The answer is that the result you get is numerically as close to zero as it gets. I don' think it's really possible to get much better results if you work with floating point numbers --- you are facing a general problem in numerical integration.

Consider this:

import numpy as np
from scipy import integrate, special
f = lambda t: np.exp(-t**2) * special.eval_hermite(12, t) * special.eval_hermite(16, t)
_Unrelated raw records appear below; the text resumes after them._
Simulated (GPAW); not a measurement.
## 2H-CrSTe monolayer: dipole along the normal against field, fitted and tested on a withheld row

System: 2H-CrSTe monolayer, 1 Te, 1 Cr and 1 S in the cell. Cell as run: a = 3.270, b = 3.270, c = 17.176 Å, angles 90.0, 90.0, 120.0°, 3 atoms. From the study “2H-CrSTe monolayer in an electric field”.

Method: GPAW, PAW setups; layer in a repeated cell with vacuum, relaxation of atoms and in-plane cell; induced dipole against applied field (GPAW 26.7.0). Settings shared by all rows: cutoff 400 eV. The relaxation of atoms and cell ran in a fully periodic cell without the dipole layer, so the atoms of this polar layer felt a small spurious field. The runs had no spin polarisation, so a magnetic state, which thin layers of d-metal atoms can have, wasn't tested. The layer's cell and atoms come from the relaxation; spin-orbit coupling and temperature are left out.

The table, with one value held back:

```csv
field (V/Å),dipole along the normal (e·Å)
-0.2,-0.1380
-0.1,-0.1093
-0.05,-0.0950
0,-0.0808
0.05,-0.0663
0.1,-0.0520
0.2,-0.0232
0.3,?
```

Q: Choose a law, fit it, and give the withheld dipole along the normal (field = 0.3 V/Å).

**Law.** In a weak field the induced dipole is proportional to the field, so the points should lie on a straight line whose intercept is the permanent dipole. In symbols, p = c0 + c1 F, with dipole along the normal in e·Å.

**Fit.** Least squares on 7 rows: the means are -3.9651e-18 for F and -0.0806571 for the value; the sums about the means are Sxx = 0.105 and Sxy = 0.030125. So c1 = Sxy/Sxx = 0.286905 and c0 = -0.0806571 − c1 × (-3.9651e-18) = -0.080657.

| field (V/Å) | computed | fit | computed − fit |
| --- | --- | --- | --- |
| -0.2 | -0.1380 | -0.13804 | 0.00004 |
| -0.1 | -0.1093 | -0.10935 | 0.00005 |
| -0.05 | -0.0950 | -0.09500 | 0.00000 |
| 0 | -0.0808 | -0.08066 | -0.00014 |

abs_ig, abs_err = integrate.quad(lambda t: abs(f(t)), -np.inf, np.inf)
ig, err = integrate.quad(f, -np.inf, np.inf)

print ig
# -10.203125
print abs_ig
# 2.22488114805e+15
print ig / abs_ig, err / abs_ig
# -4.58591912155e-15  1.18053770382e-14

The value of the integrand has therefore been computed to an accuracy comparable to the floating point epsilon. Because of the rounding error in subtracting values of a large-magnitude oscillating integrand, it's not really possible to get better results.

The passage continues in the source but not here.